Friday, July 27, 2012

Summer Summary

This is very rare that I have such a long absence from blogging, but thus is life, and it happens. Since my classes ended at Pardes, I was working for NFTY.  http://www.nftyisrael.org/ It's reform Judaism's summer trip to Israel. This was my third summer working for NFTY and my third time on the exact same trip. We spent a week in Europe in Prague, Krakow, and Warsaw. Then we fly to Israel for a four week world wind.  At the end, I flew home with the kids and now I'm in Indiana for a week to see my family before I fly back to Israel to start Ulpan (Hebrew language classes) on August 5th.

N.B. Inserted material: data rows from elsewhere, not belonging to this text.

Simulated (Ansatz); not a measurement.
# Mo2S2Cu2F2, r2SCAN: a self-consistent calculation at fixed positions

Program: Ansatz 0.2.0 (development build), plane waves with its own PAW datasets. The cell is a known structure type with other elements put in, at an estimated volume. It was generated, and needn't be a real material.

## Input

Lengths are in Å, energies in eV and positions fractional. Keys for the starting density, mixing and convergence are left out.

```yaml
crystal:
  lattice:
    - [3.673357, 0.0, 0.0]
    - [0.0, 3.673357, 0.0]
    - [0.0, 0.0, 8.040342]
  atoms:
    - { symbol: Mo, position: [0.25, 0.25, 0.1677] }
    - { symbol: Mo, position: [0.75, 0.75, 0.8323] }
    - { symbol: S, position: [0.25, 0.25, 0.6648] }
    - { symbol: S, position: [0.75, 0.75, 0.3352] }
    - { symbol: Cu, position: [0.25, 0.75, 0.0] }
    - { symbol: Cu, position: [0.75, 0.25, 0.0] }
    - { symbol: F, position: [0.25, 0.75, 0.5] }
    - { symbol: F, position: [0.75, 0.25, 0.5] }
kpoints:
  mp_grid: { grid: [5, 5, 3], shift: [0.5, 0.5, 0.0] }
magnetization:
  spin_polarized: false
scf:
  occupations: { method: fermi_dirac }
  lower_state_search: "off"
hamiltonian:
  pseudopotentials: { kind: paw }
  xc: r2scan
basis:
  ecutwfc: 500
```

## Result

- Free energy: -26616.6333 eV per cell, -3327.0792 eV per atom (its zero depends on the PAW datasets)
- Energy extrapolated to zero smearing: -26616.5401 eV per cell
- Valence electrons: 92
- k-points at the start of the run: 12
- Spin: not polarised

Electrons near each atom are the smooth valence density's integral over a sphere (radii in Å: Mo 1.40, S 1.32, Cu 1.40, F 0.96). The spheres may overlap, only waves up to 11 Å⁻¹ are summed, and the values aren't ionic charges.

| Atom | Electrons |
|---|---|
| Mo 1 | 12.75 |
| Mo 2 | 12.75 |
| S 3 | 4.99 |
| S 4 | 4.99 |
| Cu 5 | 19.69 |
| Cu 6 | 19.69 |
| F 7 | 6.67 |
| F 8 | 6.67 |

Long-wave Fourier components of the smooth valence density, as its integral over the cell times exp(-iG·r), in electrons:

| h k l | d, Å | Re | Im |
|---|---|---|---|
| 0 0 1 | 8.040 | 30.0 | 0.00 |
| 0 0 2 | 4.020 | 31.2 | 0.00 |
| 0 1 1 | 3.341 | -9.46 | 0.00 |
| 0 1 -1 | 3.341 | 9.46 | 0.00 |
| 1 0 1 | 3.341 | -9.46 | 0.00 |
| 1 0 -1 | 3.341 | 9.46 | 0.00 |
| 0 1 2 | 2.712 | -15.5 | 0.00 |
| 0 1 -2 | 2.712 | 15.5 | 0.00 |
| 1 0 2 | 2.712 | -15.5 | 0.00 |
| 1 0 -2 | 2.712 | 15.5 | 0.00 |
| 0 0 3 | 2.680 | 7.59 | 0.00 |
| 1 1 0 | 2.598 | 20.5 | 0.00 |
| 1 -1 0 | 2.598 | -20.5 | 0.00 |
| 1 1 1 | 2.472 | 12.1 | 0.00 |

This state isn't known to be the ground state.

A couple of things I learned: I'm not so reform. Or I'm reform in my own way, but I love Judaism a lot!  I don't love having the guitar at every Shabbat service. And I don't like using my phone on Shabbat and I don't like driving with the kids before Shabbat is over. And I like to do Havdalah when someone is suppose to do Havdalah, not before or after, or even the next day.  I don't personally do all these things all the time in my every day, or every Shabbat, life. But I feel like that if these things are going to be done, then they should be done at the proper time in the "correct" (open to interpretation) way. Also, some of the interpretations of the Parsha were a little too liberal for my tastes. At the end of the summer, a girl in my group wrote me a note that said, "You made me think about my Judaism because I never met a reform Jew how took their Judaism as seriously as you do." I think it's really important for people who love being Jewish and love practicing Judaism are present in the reform community or the knowledge in the youth will only reach a certain point. Reform Jews should also know everything about Judaism, and then make a choice to be reform, not to be reform because they don't know more than that.

I was waiting in the airport in New York and I needed to make a phone call, and since I'm Israeli and live in Israel, I don't have an American phone. I didn't really see anyone I felt comfortable asking.  So I was just sitting and waiting.  Then, a Jewish Orthodox family came and their three boys were going on the same plane as me to Chicago.  They sat down to wait for the flight. I immediately knew I could ask them to use their phone. Something about the wife's head covering, the husbands kippa, and the boys tzitzit was very comforting and familiar to me.  They quickly lent me their phone, even before I explained that I lived in Israel. I was surprised to feel more connected to Orthodox Jews in America than to any other American sitting next to me in the waiting area. But I have to say, it was nice and made sense to me.

Finally, tonight is Shabbat, and I was really sad to be in my house because we don't have Shabbat in my home, or we never have in the past. But tonight, I forced it. I didn't care, I really wanted it. So I put out grape juice, two pieces of bread. And with my parents, I lead the prayers in front of my parents, for the first time in my life. And then washed my hands, and then did the prayer of the "challah". First, it was SO nice, and all anger, anxiety, and things that weren't nice from the day suddenly ceased. And secondly, I was SO proud of myself. The prayers weren't perfect, I definitely stumbled a couple of times, but I did it. =) And at least now I know that Shabbat is possible in my house. And I can look forward to having Shabbat instead of looking for some other place to go.